There’s this recurring theme in my life: I’m just a passenger, staring out the window of whatever bus, car, train I happen to be in as someone else drives. I’m at their will. They’re future is mine. I’ve been too afraid to take matters into my own hands because of my fear of failure. I look head on as the car zips toward its destination, only to smash into an oncoming vehicle. I’m propelled through the windshield and am suspended in the air, slowly twisting as the glass pebbles fly around me. I have enough time to count them all until I collide with the other vehicle. I kindly smile at the other driver and utter my last words, “I guess I’m your passenger now.”
I always imagine Iggy Pop playing as this happens, but now I’m thinking The Apples In Stereo is probably a better choice.
I chatted with my ex-girlfriend online the other night. The night of my first day at work, if I’m correct. She, like several other people, have asked me when I’m planning to pop the question, get married and start breeding. In the history of my family, it seems the breeding starts, a question is kinda asked and the marriage is an inevitability. The latter rarely survives. No, I’m not saying I’m content with my current situation. I do want a family and I do want to get married, but there is just so much shit that has tainted my view on family. In my experience, family isn’t a good thing.

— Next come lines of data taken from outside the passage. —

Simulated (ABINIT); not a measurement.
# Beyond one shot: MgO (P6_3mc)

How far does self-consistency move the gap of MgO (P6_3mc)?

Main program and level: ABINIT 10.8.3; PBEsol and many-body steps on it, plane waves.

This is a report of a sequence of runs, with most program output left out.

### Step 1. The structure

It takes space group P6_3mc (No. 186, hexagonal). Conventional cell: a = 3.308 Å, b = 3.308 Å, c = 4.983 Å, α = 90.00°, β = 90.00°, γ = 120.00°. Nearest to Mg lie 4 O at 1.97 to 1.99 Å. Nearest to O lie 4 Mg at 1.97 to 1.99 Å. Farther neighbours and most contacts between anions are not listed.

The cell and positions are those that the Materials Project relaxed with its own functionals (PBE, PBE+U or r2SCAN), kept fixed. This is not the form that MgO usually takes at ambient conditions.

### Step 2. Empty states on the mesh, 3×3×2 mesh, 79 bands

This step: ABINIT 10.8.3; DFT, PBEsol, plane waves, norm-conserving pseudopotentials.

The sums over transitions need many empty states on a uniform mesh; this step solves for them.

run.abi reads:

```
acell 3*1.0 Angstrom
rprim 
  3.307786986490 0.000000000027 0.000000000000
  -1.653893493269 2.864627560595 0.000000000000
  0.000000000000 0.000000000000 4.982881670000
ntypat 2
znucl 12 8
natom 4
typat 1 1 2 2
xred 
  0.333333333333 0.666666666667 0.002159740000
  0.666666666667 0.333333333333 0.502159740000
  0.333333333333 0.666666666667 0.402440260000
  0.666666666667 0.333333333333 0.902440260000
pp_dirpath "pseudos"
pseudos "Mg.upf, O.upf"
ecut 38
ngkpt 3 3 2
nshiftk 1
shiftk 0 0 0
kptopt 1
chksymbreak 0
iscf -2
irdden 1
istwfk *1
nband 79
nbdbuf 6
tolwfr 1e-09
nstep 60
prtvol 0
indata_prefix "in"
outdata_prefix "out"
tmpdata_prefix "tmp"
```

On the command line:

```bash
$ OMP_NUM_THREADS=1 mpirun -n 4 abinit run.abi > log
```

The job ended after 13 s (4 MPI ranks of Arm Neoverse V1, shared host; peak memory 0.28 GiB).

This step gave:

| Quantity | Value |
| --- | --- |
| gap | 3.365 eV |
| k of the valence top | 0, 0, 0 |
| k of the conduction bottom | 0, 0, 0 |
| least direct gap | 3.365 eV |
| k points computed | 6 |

Marriages end and partnerships are severed. Some are doomed and others flourish during dire times. And some have a bit fatherly affection to push it off the cliff to the inevitable. My father is the model of manhood that I’d rather not be associated with. He blamed my mother for barring him from our lives, when it was the other way around. And even though we were doing fine without him, some of us decided that it was best to reconnect. I’ve tried many times and allowed myself to forgive him for the past. And new problems have started up and I have no one else to blame but a recycled scapegoat. Odd enough, said scapegoat has the impeccable timing as to return into our lives the moments the relationship goes sour.
I won’t blame my father for his transgressions, or mine. Nor those of any family member who insists on communicating with him. Because, really, we’re all passengers of the same car. Just waiting for that impending head on collision. I’m going to live a little dangerously, as well. No seat belts. Just me and the windshield.